#565924
Postby Kidman » February 2nd, 2023, 9:20 pm
"We understand that [sic] has been a delay with a fundraising undertaken by the buyer which is delaying the repayment of the vendor loan."
From the liquidator's report on the Companies House website.
If you want to try to understand the Coolabi deal here it is from page 81 of a 2022 Talenhouse share listing prospectus.

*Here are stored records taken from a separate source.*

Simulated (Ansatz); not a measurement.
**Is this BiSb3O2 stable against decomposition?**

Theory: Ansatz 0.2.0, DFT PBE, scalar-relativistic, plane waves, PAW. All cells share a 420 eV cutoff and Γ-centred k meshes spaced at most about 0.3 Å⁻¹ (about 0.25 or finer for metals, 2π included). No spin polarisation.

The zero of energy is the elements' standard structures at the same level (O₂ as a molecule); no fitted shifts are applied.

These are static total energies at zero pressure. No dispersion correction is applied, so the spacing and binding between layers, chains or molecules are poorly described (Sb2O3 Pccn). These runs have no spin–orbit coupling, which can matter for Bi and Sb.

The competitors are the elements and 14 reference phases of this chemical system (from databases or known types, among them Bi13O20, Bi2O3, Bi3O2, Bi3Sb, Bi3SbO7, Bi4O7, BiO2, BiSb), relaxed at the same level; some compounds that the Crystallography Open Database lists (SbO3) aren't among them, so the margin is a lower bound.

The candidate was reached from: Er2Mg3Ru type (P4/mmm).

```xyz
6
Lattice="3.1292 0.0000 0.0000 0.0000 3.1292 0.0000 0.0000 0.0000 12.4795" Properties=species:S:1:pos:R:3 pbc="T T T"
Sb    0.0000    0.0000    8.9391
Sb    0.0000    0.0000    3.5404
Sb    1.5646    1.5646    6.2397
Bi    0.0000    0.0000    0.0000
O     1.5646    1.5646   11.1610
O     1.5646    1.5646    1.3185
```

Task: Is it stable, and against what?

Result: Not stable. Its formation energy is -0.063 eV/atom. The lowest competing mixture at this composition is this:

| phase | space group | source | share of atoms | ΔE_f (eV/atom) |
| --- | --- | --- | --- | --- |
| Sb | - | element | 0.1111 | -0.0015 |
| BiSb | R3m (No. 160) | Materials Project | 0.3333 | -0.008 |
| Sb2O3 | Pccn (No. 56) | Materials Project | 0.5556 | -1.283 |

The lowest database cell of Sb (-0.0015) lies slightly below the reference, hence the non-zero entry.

"Coolabi Purchase Agreement
On 2 March 2021, Quest signed an unconditional share purchase agreement (the "SPA") to acquire the entire issued share capital and shareholder debt in Coolabi (the "Coolabi Interest"), with completion to take place on 31 March 2021 (the "Acquisition"). Completion did not take place on 31 March 2021 as Quest was unable to satisfy the Consideration (as defined below). Therefore, on 31 March 2021, 5 May 2021 and 24 May 2021 deeds of variation to the SPA were entered into, inter alia, deferring completion until 4 June 2021. On 4 June 2021, completion took place whereby the Coolabi Interest was transferred to Quest on the basis that Quest satisfied Coolabi's secured third party debt on Coolabi's behalf (such amount being non-refundable to Quest), albeit the Consideration was still left outstanding. Quest subsequently entered into further deeds of variation with the sellers of the shares in Coolabi (the "Non-Edge Sellers") on 1 October 2021, 2 December 2021 and 26 February 2022 (under which certain extension payments were made by Quest to the Non-Edge Sellers and Coolabi). Under the terms of such deeds of variation, inter alia, Quest transferred 238,212 management ordinary A shares in Coolabi of GBP 0.1095 each, and 6,692,845 investor ordinary shares in Coolabi of GBP 0.0013 each, to the Non-Edge Sellers (such shares, the "Repurchase Shares''). In connection with such transfer, the Non-Edge Sellers granted Quest the option to repurchase the Repurchase Shares for the sum of GBP 9.00 provided that such right is exercised (a) on or before 18 March 2022 (the "Settlement Date"), and (b) contemporaneously with Quest paying the Consideration (as defined below) and Sellers' Payables (as defined below) to the Non-Edge Sellers in full. If Quest fails to satisfy the Consideration (as defined below) and Seller's Payables (as defined below) by the Settlement Date, the Non-Edge Sellers have the right to repurchase the Coolabi Interest for nominal consideration. The option was not exercised by 18 March 2022; the Non-Edge Sellers and Quest are in ongoing discussions and the Non-Edge Sellers informally confirmed, subject to receipt of USD 25 million from the proceeds of the GEM Facility (as defined below), to postpone the Settlement Date to 27 May 2022.
The Consideration comprises the sum of (a) GBP 26,811,542.20; plus (b) 10% interest per annum on GBP 25,711,428.20 (the "Base Amount") accruing from (and including) 1 March 2021 to (and including) 28 October 2021 and 20% interest per annum on the Base Amount from (but excluding) 28 October 2021 to (but excluding) the Settlement Date; plus (c) 10% interest per annum on debt of GBP 1,100,000 (the "Coutts Related Debt") accruing from (and including) 6 August 2021 to (and including) 28 October 2021 and 20% interest per annum on the Coutts Related Debt form (but excluding) 28 October 2021 to (but excluding) the Settlement Date; plus (d) the issuance by New Value AG of ordinary shares with a value of USD 2,000,000 to the Non-Edge Sellers (the "Consideration"). The Sellers' Payables comprise the sum of GBP 692,158.05 to be paid to Pula Media and Technology Limited (being one of the Non-Edge Sellers) (the "Sellers' Payables")."